It’s a big weekend for Bobby Jindal, but can he seize the moment?
The Louisiana governor is the featured evening speaker Friday at the Redstate gathering in New Orleans and then sets off to Iowa on Saturday for a fundraiser on behalf of Gov. Terry Branstad.
For almost any potential top-tier 2016er, this back-to-back premiere event scheduling would attract gobs of media attention and piles of aftermath analysis.
But for Jindal, it’ll likely produce no more than a few headlines out of his battered home state press corps.
When he jetted up to New Hampshire in May, the Union-Leader didn’t even tease his visit on the front page. The Granite State Democratic Party chairman openly mocked his draw. And he’s placed at the bottom of virtually every GOP primary poll taken this year.
The 42-year-old Jindal is a second-tier GOP candidate at best. He’s said anyone thinking about 2016 this early should have their head examined.
But the more salient question might be what kind of plan he has in his own head to propel himself into the 2016 conversation.
He may be saying it is too early to contemplate 2016, but Jindal’s too smart a pol to deny that even this embryonic stage can be consequential. Anyone who doesn’t think so is ignoring the rapid rise of Rand Paul in a mere seven months.

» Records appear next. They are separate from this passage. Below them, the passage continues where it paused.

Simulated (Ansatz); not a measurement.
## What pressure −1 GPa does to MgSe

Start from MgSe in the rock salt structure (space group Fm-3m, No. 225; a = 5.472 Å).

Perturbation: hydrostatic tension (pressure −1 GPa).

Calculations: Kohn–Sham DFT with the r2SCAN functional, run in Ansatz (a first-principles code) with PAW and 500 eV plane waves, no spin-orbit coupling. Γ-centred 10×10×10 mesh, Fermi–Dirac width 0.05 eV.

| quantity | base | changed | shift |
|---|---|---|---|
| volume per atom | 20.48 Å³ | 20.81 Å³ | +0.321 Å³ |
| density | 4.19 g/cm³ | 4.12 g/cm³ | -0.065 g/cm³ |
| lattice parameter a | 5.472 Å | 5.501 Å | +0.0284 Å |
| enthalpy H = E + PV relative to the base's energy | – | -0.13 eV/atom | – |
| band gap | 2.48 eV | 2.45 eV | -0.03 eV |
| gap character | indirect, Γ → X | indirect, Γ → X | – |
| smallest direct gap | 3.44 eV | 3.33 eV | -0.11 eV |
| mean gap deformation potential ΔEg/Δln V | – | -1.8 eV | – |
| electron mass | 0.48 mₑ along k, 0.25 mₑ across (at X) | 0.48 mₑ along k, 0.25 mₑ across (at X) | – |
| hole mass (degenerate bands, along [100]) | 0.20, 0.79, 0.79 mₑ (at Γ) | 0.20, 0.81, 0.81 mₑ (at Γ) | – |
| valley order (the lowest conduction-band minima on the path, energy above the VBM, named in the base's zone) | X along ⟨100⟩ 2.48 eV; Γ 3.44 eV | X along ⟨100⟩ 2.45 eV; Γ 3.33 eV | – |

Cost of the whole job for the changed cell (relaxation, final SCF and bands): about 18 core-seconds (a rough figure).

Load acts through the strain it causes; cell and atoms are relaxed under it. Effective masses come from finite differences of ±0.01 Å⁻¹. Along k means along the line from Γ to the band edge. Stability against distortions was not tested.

This would appear to be a prime weekend for Jindal to make news. But it won’t be easy.
The first red flags: Two speakers in front of him at Redstate could easily spur more interest. Near the noon hour, Matt Bevin, the Kentucky tea party Senate candidate challenging Mitch McConnell addresses attendees. Then it’s Sen. Ted Cruz — who has consistently vacuumed up Washington media attention even before he was sworn in.
Journalists will be watching if Bevin has the gravitas and chops to go toe to toe with McConnell. They’ll be reading Cruz for whether he’s toning down his rhetoric after a week in which he was accused of painting his GOP colleagues as cowardly lemmings. Jindal needs a robust, fresh speech — and not recycled lines about “the stupid party,” which he first uttered last fall.
Saturday’s event in Iowa doesn’t appear open to press. But Jindal’s team could easily make some news in the Hawkeye State, either through an interview with the Des Moines Register or a staged photo opportunity or media availability.
Of course, it’s more likely they’ll choose not to. And perhaps that’s all part of the lay-low strategic plan.
But as a familiar second-term governor who is wallowing in the low single digits in early primary polling — 1 percent in Iowa, 2 percent in New Hampshire — the smarter play for Jindal would be to harness his intellectual capacity and political chutzpah and seize the moment.
With Rick Perry on his way out of office, Chris Christie and Scott Walker on their way to reelection and Rand, Ted and Marco all commanding continuous coverage of their Washington ways, there’s no time to waste for Bobby Jindal.
Even if that means having his own head examined.